RE: [BioRDF] Scalability from Cutler, Roger (RogerCutler) on 2006-04-06 (public-semweb-lifesci@w3.org from April 2006)

From: Cutler, Roger (RogerCutler) <RogerCutler@chevron.com>
Date: Thu, 6 Apr 2006 12:42:32 -0500
To: "Susie Stephens" <susie.stephens@oracle.com>, public-semweb-lifesci@w3.org
Message-ID: <0C237C50B244FD44BE47B8DCE23A3052011C6449@HOU150NTXC2MC.hou150.chevrontexaco.net>

No problem.  Getting back to the main subject of the thread, I'm a
little curious whether you've got some Oracle perspective on this issue.
I understand that new Oracle databases are putting RDF into some sort of
triple-store, but I don't know much about the details.  Some questions
that occur to me, but maybe not exactly the right questions:

- Does the RDF just go in as-is or is it compressed in some way?  If
there is a size factor of something like 15 from the data itself, are
these RDF stores tending to be real bulky?

- Is there some sort of indexing and related join-like function?  If so,
what are the performance characteristics?

As I said, I don't have any experience with the RDF stuff, but some
thoughts based on my experience with relational databases:

- Just because you've got your data in an Oracle (or any other) database
doesn't mean you are going to be able to get at it in a performant
manner.  The devil is in the details.

- Operations that initiate a full read of a Gigabyte database are
extremely painful.

- Big joins can also be extremely painful.  Would traversing a big bunch
of RDF look something like an incredibly complex hairball of complex
joins?  If so, is there a potential problem here?

-----Original Message-----
From: Susie Stephens [mailto:susie.stephens@oracle.com] 
Sent: Wednesday, April 05, 2006 5:47 PM
To: Cutler, Roger (RogerCutler)
Subject: Re: [BioRDF] Scalability

Roger,

We didn't have a BioRDF call this week, as it clashed with Bio-IT World.

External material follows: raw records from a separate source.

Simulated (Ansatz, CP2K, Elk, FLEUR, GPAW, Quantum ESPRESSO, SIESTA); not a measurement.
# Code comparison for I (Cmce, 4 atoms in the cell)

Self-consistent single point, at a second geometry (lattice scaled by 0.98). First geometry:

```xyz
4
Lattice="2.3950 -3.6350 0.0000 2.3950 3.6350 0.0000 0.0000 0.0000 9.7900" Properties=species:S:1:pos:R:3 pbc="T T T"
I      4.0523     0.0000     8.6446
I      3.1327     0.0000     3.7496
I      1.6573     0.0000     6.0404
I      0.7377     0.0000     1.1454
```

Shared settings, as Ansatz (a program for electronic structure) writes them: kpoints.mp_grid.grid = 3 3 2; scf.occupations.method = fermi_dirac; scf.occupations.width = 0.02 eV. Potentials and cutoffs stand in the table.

This was posted on the Wiki
(http://esw.w3.org/topic/HCLSIG_BioRDF_Subgroup).

Cheers,

Susie



Cutler, Roger (RogerCutler) wrote:

>Somewhere down near the bottom of the lengthy thread that started with 
>a query about ontology editors, someone casually mentioned that 53 Mby 
>of data that was "imported" -- from which I infer it was not binary, 
>compressed data but in some sort of text format -- turned into over 800

>Mby of RDF.  Frankly, a factor of 15 in size, possibly from a format 
>that is fairly large to start out with, worries me.  There have since 
>been some comments that sound like people think that they are going to 
>deal with this by generating RDF only on-the-fly, as needed.  It seems 
>to me, given the networked nature of RDF, that this is likely to have 
>its own problems.  None of the solutions of which I am aware that 
>actually are in operation work this way, but I will freely admit that 
>my experience level here is pretty low.
>
>It seems to me that there are at least three ways that one might try to

>cope with this issue:
>
>1 - Generate the RDF on-the-fly (as I said, I'm personally dubious 
>about this one).
>
>2 - Make the RDF smaller somehow (maybe by making the URI's shorter, a 
>al tinyurl???)
>
>3 - Limit the amount of information that is actually put into RDF to 
>some sort of descriptive metadata and keep pointers to the real data, 
>which is in some other format.
>
>I think that the third approach is what I have seen done, but I get the

>impression that people may not be thinking in this way in this group.
>
>I've prefaced this [BioRDF] because there has already been some 
>discussion of scalability in that context and I believe that this issue

>has recently been upgraded in the deliverables of this subgroup.
>
>Incidentally, what happened to the BioRDF telcons on Monday?  I was on 
>vacation for a while and when I came back it didn't seem to be there.
>
>
>  
>

Received on Thursday, 6 April 2006 17:43:49 UTC